In a North American lumber market going from bad to worse with each passing day, the one bright economic light is NBSK (Northern Bleached Softwood Kraft) pulp. Currently the US price for this international commodity stands at US $830 per ton. The European price is US $800. This week producers announced another US $20 price hike, to take effect in September, and bring pulp to its highest level since the end of 1995 (US $910).
2005 was a very poor year for pulp (ironically, lumber and panel prices were enjoying record highs) for various reasons, yet the industry rallied to push through price increases. By November of 2006 European pulp was up US $126 (to US $725).
As the forest products industry has become more intergrated, lumber companies have come to supply their pulp mills with chips from their own sawmills. The turmoil of the past few years saw massive closures across Canada and the US, as new countries emerged with highly-competitive pulp of their own (S. America, Indonesia, India, China). Some pulp mills were bought by other lumber companies, but more than a few continue to stand idle today (St. Stephens, NL; Prince Albert, SK). Just like Port Alice on Vancouver Island, these towns are destined to die -having lost basically the only employer- unless another source of revenue can be found. Terrace, BC also continues to struggle after the closure of several mills (due to decadent forests), the last being the New Skeena mill. The forests of the area, having stood for too long (no major forest fires) can no longer be harvested for any useful purpose, even wood chips, and will simply rot where they stand making it very difficult indeed for new growth to take hold.

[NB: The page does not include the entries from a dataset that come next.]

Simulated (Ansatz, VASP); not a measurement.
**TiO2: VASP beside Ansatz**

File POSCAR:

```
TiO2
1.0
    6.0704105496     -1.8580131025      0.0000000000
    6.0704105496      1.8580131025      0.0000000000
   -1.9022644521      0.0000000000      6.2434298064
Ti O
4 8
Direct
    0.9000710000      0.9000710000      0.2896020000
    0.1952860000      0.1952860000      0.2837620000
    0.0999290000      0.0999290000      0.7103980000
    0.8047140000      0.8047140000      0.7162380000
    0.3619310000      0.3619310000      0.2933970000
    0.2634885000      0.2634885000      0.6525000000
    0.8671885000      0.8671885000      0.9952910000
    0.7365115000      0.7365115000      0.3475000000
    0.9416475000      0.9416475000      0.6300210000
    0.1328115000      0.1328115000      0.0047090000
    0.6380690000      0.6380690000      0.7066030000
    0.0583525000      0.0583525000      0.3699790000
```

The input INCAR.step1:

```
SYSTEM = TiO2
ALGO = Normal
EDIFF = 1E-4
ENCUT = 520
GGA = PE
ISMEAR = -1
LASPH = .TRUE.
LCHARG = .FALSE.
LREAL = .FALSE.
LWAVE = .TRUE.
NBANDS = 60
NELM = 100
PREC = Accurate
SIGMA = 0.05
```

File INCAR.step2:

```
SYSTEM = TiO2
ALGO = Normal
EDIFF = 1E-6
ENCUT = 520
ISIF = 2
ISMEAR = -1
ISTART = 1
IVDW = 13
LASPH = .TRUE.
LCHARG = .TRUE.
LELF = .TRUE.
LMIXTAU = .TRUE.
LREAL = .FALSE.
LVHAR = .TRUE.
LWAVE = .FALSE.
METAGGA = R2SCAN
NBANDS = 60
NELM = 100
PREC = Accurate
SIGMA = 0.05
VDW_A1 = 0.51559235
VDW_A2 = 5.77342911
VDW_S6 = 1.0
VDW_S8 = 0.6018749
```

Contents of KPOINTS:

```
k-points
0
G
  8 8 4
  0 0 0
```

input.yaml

When there is a down-cycle in the market, as we have right now in North America, and many mills are under curtailment to keep supply down, there are less chips generated to service pulp mills. However, as it is only pulp that can currently garner profits for producers, the price of chips goes up when pulp mills need to source product from the open market. The only other recourse for Canadian producers, in a last-ditch attempt to prevent the bleeding out of their bottom line, is to export raw logs. The temptation is irresistable; they can circumvent paying the new 15 per cent tax (duty) on dimension and panel products imposed by the latest Softwood Lumber “Agreement”, and they save on all the production costs. This short-term solution has always proven in the past to be an unwise choice, and exceedingly unpopular with the industry (generally companies deny shipping raw logs altogether, but it’s difficult to hide a fully loaded ship leaving port!) because it affects timber prices locally, costs jobs, and takes business out of the hands of wholesalers and exporters.
The brutal crash of the US housing market, and now the absolute scandal of the sub-prime mortgage debacle, has brought Canada’s main lumber customer to it’s knees. It is generally acknowledged by analysts that America will see recovery at the end of 2008. I, however, said at the beginning of this year, that there will not be a turn-around until the spring building season of 2009 at the soonest. I still stand by that (in fact, I frankly think it might be even longer but don’t want to ring more alarm bells than are already going off).